"Left for Dead": Spirits made from discarded beer!

Article here: http://www.kansascity.com/living/food-drink/article80145277.html

This distillery in Kansas City is taking waste beer that would have otherwise been poured down the drain by the Boulevard Brewing Co, and distilling it into… what would you call it? Just “spirits”? I guess the taste would largely depend on what kind of beer it was distilled from. As the article states:

It sounds intriguing. I’ll have to pick me up a bottle once it hits the stores.

I made some of that from some of my failed fermentation attempts: beer that wasn’t good, overly sweet mead, and pear wine that was disgusting. And the result out of the still and diluted to 80 proof was…disgusting. But I threw in some oak cubes, forgot it about for a year, and when I tried it again it was surprisingly very good.

Their spirits, with a more uniform source, have better potential. But I might wait for the barrel-aged versions.

This is something you can make from bar swill?

This reminds me of the beers BrewDog of Scotland made:
Tactical Nuclear Penguin at 32% ABV
Sink The Bismarck at 41% and
The End Of History at 55%.
For these they used ice distilling so it might retain more “beeryness” than the heat distillation method. I’ve tried Tactical Nuclear Penguin and I’d describe it as beer brandy.

From the article I think it’s more “this barrel of beer doesn’t fit the style so we’re not going to tap it and serve it to customers” that’s being distilled, NOT “Bob only half finished his beer before falling off his stool drunk” leftovers.
Basically, if you screwed up brewing the beer by adding too much/little of the hops/malt/yeast/water, you distill it instead of throwing it away.

I’ve had several vintages of Sam Adams Utopias (~27%ABV).

Very nice stuff, I wish I could afford to have a few bottles at home.

Technically it IS a whiskey of some kind as it’s distilled from fermented grain, but they probably would have to label it as Hop Flavored Whiskey, and that sounds unpleasant. Without the hops, they’d probably be able to label it as Light Whiskey or maybe Straight Malt Whiskey (if aged appropriately).

https://www.ttb.gov/spirits/bam/chapter4.pdf (pages 4-2 through 4-5, and 4-12).

I have a hard time wrapping my head around the idea of “waste beer”. :eek:

Of the hundreds of homebrews I’ve whipped up, I’ve only had one I couldn’t drink. A friend of mine tried it, and said, "That’s the best homebrew Guinness I’ve ever tasted!"

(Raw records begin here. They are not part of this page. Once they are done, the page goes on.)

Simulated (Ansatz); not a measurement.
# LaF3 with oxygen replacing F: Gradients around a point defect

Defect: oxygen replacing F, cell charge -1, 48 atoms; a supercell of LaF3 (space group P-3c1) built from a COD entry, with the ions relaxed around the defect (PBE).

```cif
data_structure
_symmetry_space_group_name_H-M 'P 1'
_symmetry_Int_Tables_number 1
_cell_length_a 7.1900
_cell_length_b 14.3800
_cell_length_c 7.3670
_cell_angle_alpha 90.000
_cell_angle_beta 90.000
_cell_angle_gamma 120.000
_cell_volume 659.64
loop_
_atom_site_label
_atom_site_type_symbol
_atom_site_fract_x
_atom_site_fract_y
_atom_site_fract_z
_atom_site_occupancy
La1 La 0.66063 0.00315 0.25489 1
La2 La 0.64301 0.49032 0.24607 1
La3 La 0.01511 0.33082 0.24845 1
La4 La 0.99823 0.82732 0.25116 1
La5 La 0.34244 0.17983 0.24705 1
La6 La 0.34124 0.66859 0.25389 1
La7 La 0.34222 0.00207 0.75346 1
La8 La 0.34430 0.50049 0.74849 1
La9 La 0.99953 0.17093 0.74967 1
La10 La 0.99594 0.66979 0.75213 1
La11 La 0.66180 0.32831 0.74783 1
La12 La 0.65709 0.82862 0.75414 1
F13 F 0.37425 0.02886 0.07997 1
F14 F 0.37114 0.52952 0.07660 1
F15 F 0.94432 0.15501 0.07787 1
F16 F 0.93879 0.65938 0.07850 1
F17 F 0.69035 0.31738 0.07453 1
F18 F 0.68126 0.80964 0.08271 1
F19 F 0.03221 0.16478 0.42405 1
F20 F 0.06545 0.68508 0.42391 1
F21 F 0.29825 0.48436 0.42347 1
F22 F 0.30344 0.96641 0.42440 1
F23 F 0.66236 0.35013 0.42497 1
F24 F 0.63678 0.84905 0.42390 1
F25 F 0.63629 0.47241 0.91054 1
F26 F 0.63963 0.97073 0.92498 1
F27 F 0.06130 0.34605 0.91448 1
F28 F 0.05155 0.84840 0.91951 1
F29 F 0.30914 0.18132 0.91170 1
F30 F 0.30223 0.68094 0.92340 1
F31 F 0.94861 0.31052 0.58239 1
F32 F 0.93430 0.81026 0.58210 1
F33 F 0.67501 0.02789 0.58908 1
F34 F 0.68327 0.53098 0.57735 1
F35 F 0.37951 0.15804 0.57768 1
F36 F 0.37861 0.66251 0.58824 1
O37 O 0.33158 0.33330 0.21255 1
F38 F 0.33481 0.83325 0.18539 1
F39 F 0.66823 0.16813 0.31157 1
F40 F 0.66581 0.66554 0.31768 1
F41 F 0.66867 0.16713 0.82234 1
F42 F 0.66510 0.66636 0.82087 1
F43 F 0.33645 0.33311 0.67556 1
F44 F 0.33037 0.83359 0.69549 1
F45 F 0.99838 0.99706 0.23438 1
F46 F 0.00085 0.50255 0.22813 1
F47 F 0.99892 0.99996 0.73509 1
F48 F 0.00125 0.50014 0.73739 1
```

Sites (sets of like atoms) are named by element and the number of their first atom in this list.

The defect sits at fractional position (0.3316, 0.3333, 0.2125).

Heh. A friend made a Farm House Ale last year and contamination with Lactobacillus or similar turned it into an extreme sour. He was going to dump the batch, but I convinced him to bottle it for me and a few other sour-lovers.

Out here in Colorado it’s normally called Bier Schnapps the best example is Feisty Spirits. There is going to be a lot more of these distilled spirits specialties as the craft spirits industry continues to mature.

From a bigger brewer it can make sense. If you’re producing an IPA, a Golden Ale, and a Red Irish, and you produce something that’s black and opaque, it may be delicious but you can’t bottle it as any of your current offerings. A really tiny brewery might just make a one-off for the batch, but larger ones probably consider it a waste.

Yeah, it’s probably process control issues, like pitching too little yeast, or fermenting at the wrong temp, or getting the grain bill a little off. Nothing that would make a bad batch of beer, but flaws that would make it clearly NOT say… the standard Boulevard Wheat.

I mean, what if someone botched it up and put 3x the amount of bittering hops in the kettle? I suspect the resulting beer would probably actually be pretty good, but it wouldn’t be Boulevard Wheat, and I don’t know if they’d be able to turn on a dime and resell it as some kind of limited edition brew, as the labeling has to all be ATF/TTB approved. Even if they could, it’s time, effort and money to do that, and in the larger breweries, it might well be cheapest to just dump the beer.

You or I would just keep it since it’s drinkable, and enjoy it for what it is, without any real expectations as to style or comparisons to previous brews.

AFAIK, that is not distilled, though. It’s just fermented/brewed.

You are correct. All the talk about high gravity products got me worked up.:smiley:

Try some of the eisbocks that are made by freeze distillation - drop the temperature until some of the water forms ice crystals, then remove those leaving a higher alcohol beer that retains more aromatics than with regular distillation. There’s been a battle raging over who can make the highest ABV, with the latest I know of at 67.5%.

It would be interesting to compare these to the distilled spirits made from beer. And if I had $150-800 per bottle to spare, I’d get right on it.